UAE and Chile – Income Tax Treaty between Chile and the United Arab Emirates was effective on 1 January 2023.

UAE and Zambia – The UAE and Zambia tax treaty entered into force on 13 January 2023 and has been retrospectively effective since 1 January 2023. The withholding tax rates are 5% on Dividends, Interests, Royalties, and Technical Services.

UAE and Democratic Republic of Congo – As per the latest information provided in the August 2023 update by the UAE MoF, the Income Tax Treaty (2021) between Congo and the UAE became effective on 24 January 2023. This treaty will be applicable from 1 January 2024 for withholding and other taxes.

February:

UAE and Gabon – The UAE and Gabon tax treaty entered into force on 16 February 2023 and was retrospectively effective from 1 January 2019. The withholding tax rates are 10% on Dividends and Royalties, 7% on Interests, and 7.5% on Technical and other Services.

May:

UAE and Czech Republic – The Czech Republic and the UAE signed the Czech Republic – UAE Income Tax Treaty (2023). The signing was held in Prague on 24 May, marking a significant milestone in bilateral cooperation between the two nations.

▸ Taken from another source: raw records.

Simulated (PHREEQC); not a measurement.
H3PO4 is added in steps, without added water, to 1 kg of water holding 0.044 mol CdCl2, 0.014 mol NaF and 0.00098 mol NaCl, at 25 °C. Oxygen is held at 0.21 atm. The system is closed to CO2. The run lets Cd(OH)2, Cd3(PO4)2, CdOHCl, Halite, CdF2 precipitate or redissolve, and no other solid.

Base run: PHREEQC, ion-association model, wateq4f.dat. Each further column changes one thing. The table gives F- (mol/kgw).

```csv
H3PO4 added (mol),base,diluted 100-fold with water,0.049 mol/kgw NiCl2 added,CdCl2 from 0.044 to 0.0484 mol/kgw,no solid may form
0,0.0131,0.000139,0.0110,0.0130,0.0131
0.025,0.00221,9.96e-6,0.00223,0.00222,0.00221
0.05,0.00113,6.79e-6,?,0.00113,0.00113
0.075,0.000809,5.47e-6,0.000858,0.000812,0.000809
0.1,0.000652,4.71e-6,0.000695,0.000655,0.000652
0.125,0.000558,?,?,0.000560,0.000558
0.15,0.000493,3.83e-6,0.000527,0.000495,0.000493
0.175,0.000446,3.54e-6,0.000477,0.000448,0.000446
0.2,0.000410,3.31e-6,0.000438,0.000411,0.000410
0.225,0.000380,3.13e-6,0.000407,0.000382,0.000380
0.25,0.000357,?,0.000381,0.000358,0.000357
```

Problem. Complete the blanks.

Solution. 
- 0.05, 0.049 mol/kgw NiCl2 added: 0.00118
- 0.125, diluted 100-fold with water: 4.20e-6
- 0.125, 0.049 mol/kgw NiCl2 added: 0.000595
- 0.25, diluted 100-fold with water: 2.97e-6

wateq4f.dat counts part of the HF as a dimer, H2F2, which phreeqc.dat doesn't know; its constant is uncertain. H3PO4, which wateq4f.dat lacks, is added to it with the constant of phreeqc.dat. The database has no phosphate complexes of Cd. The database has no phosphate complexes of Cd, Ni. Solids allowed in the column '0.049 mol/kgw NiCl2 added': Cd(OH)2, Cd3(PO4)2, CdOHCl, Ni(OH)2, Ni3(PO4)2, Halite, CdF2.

UAE and Swiss Federal Council (Bundesrat) – The Swiss Federal Council (Bundesrat) approved the Protocol to the Switzerland – UAE Income Tax Treaty (2011) on 17 May 2023.

August:

UAE and Cambodia – The third round of negotiations regarding a tax treaty between Cambodia and the United Arab Emirates took place on 21 August 2023. During this meeting, the representatives of both nations addressed all outstanding matters that were carried over from the previous round, which was held earlier on 11 April 2023, leading to an agreement on 30 of the 31 articles under discussion for the Tax Treaty

October:

UAE and Ukraine – As of 19 October 2023, the amending Protocol of Ukraine – United Arab Emirates Income and Capital Tax Treaty (2003) has come into effect. The amending Protocol was signed on 14 February 2021 and will be applicable from 1 January 2024 for withholding and other taxes.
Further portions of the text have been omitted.